Study: Parental Employment Boosts Children’s Economic Mobility
Children who grow up in poor communities where parents see improvements in employment—even if their own parents do not—end up economically better off in adulthood, according to the results of a new study (The Wall Street Journal, subscription).
What’s going on: After analyzing data on Americans born from 1978 to 1992, researchers from Harvard University and the U.S. Census Bureau “found that when employment among the poor parents of children in a community improves, those children are better off economically as adults. … Outcomes also improve for children who simply grow up in a neighborhood where more parents have jobs,” according to the Journal.
- Some researchers had long expected this was the case, but the study marks the first time it has “been shown systematically.”
- The converse can be seen, too: “In places where parental employment deteriorates, the opposite happens—children do worse as adults.”
Racial differences: White children born into low-income families in 1992 were less likely to move up economically than those born in 1978, while Black children born into low-income families in 1992 were more likely to move up economically than those born in 1978.
Why it’s important: “The new research echoes the work of sociologist William Julius Wilson, who … put forward the hypothesis that it wasn’t just growing up poor, but growing up where everybody else was poor that weighed on economic prospects.”

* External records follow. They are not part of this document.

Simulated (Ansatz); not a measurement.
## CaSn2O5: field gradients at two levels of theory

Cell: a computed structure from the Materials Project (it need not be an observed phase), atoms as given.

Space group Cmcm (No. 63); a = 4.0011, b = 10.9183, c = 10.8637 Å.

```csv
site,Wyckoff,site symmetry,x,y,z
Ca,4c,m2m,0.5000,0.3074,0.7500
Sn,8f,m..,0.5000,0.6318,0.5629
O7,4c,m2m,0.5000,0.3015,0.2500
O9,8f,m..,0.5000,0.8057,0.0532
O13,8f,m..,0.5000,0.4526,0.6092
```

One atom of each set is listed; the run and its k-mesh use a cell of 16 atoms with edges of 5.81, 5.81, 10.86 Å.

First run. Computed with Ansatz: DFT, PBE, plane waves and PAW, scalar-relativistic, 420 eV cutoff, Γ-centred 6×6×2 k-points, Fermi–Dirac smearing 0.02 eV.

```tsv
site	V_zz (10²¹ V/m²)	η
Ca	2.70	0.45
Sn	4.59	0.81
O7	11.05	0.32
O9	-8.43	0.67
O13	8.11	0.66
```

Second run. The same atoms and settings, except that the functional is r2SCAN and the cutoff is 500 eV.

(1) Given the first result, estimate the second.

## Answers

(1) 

- The findings point toward “the possibility of developing community-level interventions that help poor children in places where mobility is constrained. Employment rates, whether or not they are a deciding factor in opportunity, have the advantage of being well-measured and timely, providing an early-warning signal of where children might be at risk.”
Manufacturers say: “This research study reaffirms what many manufacturers have long understood: creating meaningful and dignified jobs can transform lives and strengthen families for generations within our communities,” said Ketchie President and Owner and NAM Small and Medium Manufacturers Group Chair Courtney Silver.